Can HR and Marketing Combine to Form a Solid Recruitment Strategy?

30th May 2018

On the surface, marketing and Human Resources (HR) might seem worlds apart in terms of what they offer. However, dig a little bit beneath the surface of these two different departments and you’ll find that they actually share strikingly similar principles!

Understanding Human Resources’ Role in Recruitment

What’s the most important factor people look for when applying for a job? Well, aside from the paycheck, it’s the company’s reputation, morals and ethos. Simply put, you’d rather work for a business you respect and enjoy working for… than one you don’t.

So, if you’re looking to hire great talent, your HR department needs to understand the importance of employer branding. While this strategy could cost more, the chance to secure employees that will greatly benefit your business is an opportunity too good to miss. This is why marketing and HR need to work together, since HR understands the importance of company morale, beliefs, and values, and marketing knows how to inject creativity and innovation into campaigns.
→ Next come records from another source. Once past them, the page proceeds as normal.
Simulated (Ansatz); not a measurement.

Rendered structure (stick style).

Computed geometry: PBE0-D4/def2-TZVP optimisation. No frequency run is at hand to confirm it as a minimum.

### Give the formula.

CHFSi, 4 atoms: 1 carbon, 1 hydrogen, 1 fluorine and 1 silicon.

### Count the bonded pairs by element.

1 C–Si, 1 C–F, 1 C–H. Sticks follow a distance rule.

Today, we’re going to be looking at one specific branch of marketing to discover if it’s an effective recruitment strategy, and that branch is direct mail marketing.

Does Direct Mail Work for Recruiting?

You might already be asking the question ‘what does direct mail have to do with recruitment?’

Well, it turns out that direct mail might hold some advantages over other recruitment strategies. One campaign that highlighted direct mail’s recruitment success was Davis Advertising (Philidelphia). He highlighted the importance of using direct mail to recruit employees within a reasonable commuting distance using mailing lists.

Why? Because in his words, “no other medium reaches a higher concentration of our geo-targeted audience.” Even if you’re mailing to a small audience (3,000 to 5,000), if you’re targeting people who have shown an interest in what you’re offering, then it’s likely your response rate will be positive.

So, what makes a good campaign? How do you engage potential employees with something that drops through their letterbox? Let’s see how Air Force FM did it…

The Success of the Air Force FM Campaign

Arguably, the most successful and well-known direct mail campaign was the Air Force FM campaign. The campaign was simple and innovative, because it encouraged its recipients to design a radio to hear the secret transmission once completed.

The campaign worked for many reasons: their target audience was perfect for the campaign (university engineering students), it was innovative, and it came with a major challenge—no instructions! Once they assembled the radio, the recipients received a fast track to an exciting career in engineering. Plus, even those who didn’t end up applying for the course had a great time fiddling and tinkering with the radio, it’s something that engaged and inspired students and creatives alike.

Sure, it’s not as if this campaign immediately found the perfect candidates for their university, but what it did do was send a message and encourage recipients to immerse themselves with their product. And it worked!

Are There Ways Where It Won’t Work?

The short answer is yes. When you’re recruiting, if you’re contacting people who haven’t shown interest in what you’re offering (service, product, company etc) then you’re going to be looking at a diabolical response rate. Let’s put this into direct mailing terms: if you’re sending out recruitment flyers to a cold list, not only will your ROI suffer but you’ll be burning money, fast. The same concept is applicable to almost every recruitment structure: know your target audience.

You need to be sending your recruitment campaigns to people who have either already done business with you, or people who have shown a legitimate interest in what you’re offering. This is where data cleaning is so important. Not only does it save you money on print and postage duplication and those who have move property, but it also highlights and removes the deceased from the mailing list.

How Marketing Can Learn from Human Resources

What marketing (and direct mail) and HR share in common is that both focus on building relationships with your customers.

By working alongside HR, marketing departments will be able to engage effectively with employees on a more personal level, something that marketers rarely explore. HR’s core principles are in their organisation, people’s beliefs, and their values. Combining these can only lead to better customer communication and understanding, and this spells good news for direct mail, which heavily relies on getting personal with customers and maintaining healthy relationships.